HomePHP Page 4 - Plugging RDF Content Into Your Web Site With PHP
Fresh Meat - PHP
A Web site which dynamically updates itself with the latestnews and information? Nope, it's not as far-fetched as it sounds. Asthis article demonstrates, all you need is a little imagination, acouple of free RDF files and some PHP glue.
Since RSS is, technically, well-formed XML, it can be processed using standard XML programming techniques. There are two primary techniques here: SAX (the Simple API for XML) and DOM (the Document Object Model).
A SAX parser works by traversing an XML document and calling specific functions as it encounters different types of tags. So, for example, I might call a specific function to process a starting tag, another function to process an ending tag, and a third function to process the data between them. The parser's responsibility is simply to sequentially traverse the document; the functions it calls are responsible for processing the tags found. Once the tag is processed, the parser moves on to the next element in the document, and the process repeats itself.
A DOM parser, on the other hand, works by reading the entire XML document into memory, converting it into a hierarchical tree structure, and then providing an API to access different tree nodes (and the content attached to each). Recursive processing, together with API functions that allow developers to distinguish between different types of nodes (element, attribute, character data, comment et al), make it possible to perform different actions depending on both node type and node depth within the tree.

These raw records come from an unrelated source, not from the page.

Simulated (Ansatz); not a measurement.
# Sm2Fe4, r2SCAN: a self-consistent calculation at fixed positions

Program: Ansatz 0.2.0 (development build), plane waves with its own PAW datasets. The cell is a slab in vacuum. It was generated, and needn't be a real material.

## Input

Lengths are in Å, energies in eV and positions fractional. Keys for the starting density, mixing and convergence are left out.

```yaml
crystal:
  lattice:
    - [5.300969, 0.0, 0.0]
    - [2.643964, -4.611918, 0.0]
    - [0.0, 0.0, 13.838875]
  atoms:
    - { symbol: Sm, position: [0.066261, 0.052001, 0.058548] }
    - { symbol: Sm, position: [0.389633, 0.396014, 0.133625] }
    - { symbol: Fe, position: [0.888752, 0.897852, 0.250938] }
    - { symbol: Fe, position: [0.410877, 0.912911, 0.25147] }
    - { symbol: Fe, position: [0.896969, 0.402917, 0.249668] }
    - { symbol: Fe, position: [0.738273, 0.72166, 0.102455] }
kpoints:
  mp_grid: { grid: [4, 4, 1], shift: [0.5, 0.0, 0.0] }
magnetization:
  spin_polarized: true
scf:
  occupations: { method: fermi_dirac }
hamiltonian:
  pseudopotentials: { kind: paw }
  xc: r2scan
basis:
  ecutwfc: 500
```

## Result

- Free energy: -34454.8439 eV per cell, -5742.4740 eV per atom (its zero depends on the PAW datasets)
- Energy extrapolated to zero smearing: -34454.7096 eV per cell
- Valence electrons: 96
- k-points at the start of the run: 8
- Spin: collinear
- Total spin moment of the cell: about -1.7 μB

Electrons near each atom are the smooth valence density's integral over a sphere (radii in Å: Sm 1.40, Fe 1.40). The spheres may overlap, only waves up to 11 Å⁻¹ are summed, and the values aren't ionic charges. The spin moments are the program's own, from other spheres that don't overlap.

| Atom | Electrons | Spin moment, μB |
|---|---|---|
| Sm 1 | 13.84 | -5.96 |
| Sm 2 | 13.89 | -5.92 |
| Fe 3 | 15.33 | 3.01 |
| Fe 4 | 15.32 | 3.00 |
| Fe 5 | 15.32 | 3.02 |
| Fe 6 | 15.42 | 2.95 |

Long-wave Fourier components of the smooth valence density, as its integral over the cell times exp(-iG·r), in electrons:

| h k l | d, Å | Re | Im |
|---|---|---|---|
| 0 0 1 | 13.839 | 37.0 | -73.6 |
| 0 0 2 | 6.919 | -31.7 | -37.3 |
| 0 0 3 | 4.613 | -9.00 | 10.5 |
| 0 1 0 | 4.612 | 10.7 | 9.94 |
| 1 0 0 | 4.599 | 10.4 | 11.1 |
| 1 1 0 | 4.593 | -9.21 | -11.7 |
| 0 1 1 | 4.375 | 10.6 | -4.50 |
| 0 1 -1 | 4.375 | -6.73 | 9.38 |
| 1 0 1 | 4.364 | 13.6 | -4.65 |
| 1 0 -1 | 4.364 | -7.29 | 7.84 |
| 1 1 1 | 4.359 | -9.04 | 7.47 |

SAX and DOM parsers are available for almost every language, including your favourite and mine, PHP. I'll be using PHP's SAX parser to process the RDF examples in this article; however, it's just as easy to perform equivalent functions using the DOM parser.
Let's look at a simple example to put all this in perspective. Here's the RDF file I'll be using, culled directly from http://www.freshmeat.net/ :
<?xml version="1.0" encoding="ISO-8859-1"?>
<rdf:RDF xmlns:rdf="http://www.w3.org/1999/02/22-rdf-syntax-ns#"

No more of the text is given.